Tuesday, July 7, 2015

A Picture Paints a Thousand Words

Yesterday we welcomed our first group of playwrights to Summer Theatre Camp at Playwrights Theatre. Among the many things we've done in the first two sessions was a writing exercise in which the group began a story using this painting by American painter Norman Rockwell.

April Fool's 1948 by Norman Rockwell
from The Saturday Evening Post
According to The Saturday Evening Post website, Rockwell painted a series of April Fool's Day paintings for the magazine's cover page as a reprieve from his famous Four Freedoms work. The first picture was published in 1943; another in 1945; the last in 1948, which is the one with which the class worked today. First, the class discussed what they saw in the painting and then were asked questions about the characters and the setting:

Who are these people?
What is the relationship between these people?
Who is the main character in the picture?
Where are they?
What is going on?

As you can imagine, the group developed a whole host of ideas and quickly noticed the "errors" in the painting: a series of oddities and mix-ups that Rockwell included for Post readers to find. The class was asked to consider this painting as a moment in the story of the main character (they choose the girl with the doll for this purpose) and began to develop a story idea.

The group named the girl Nancy Jane (a combination of the two more popular suggestions) and decided that she was a proper, stubborn, and taciturn (great word!) girl of about 11 years old who is living with her grandfather while Mom and Dad are on a world tour for the summer. Somehow she has discovered these oddities in her grandfather's attic and in this moment he is explaining to her how they are artifacts to a mystical world for which he serves as some kind of gatekeeper.

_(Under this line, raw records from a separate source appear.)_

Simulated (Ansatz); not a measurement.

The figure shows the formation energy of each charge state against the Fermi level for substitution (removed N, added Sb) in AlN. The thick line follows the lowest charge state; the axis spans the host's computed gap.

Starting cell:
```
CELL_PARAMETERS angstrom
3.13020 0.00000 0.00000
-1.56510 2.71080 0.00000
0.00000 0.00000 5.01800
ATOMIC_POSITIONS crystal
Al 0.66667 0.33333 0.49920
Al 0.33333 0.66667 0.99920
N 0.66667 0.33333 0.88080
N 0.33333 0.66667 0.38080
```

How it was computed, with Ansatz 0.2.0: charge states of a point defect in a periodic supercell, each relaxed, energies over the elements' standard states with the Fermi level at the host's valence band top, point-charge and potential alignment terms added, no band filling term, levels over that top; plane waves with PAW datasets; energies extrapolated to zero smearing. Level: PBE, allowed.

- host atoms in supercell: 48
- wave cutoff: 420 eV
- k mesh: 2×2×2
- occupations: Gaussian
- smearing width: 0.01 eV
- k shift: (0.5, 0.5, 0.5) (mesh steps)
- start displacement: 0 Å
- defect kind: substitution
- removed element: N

This is just one scenario that came up in the group discussion. With so many objects in the frame, there is a wealth of possibility as far as what the story is about and how it proceeds forward from the moment captured in the picture. We also discussed what Nancy Jane's journey might be, the obstacles she would face, and eventually how she would find her way home. They were having such a great time with this story that it was disappointing to have to stop, but time is short in our 10 day workshop and they had their own story ideas that needed attention. However, I look forward to using this picture in writing workshops yet to come!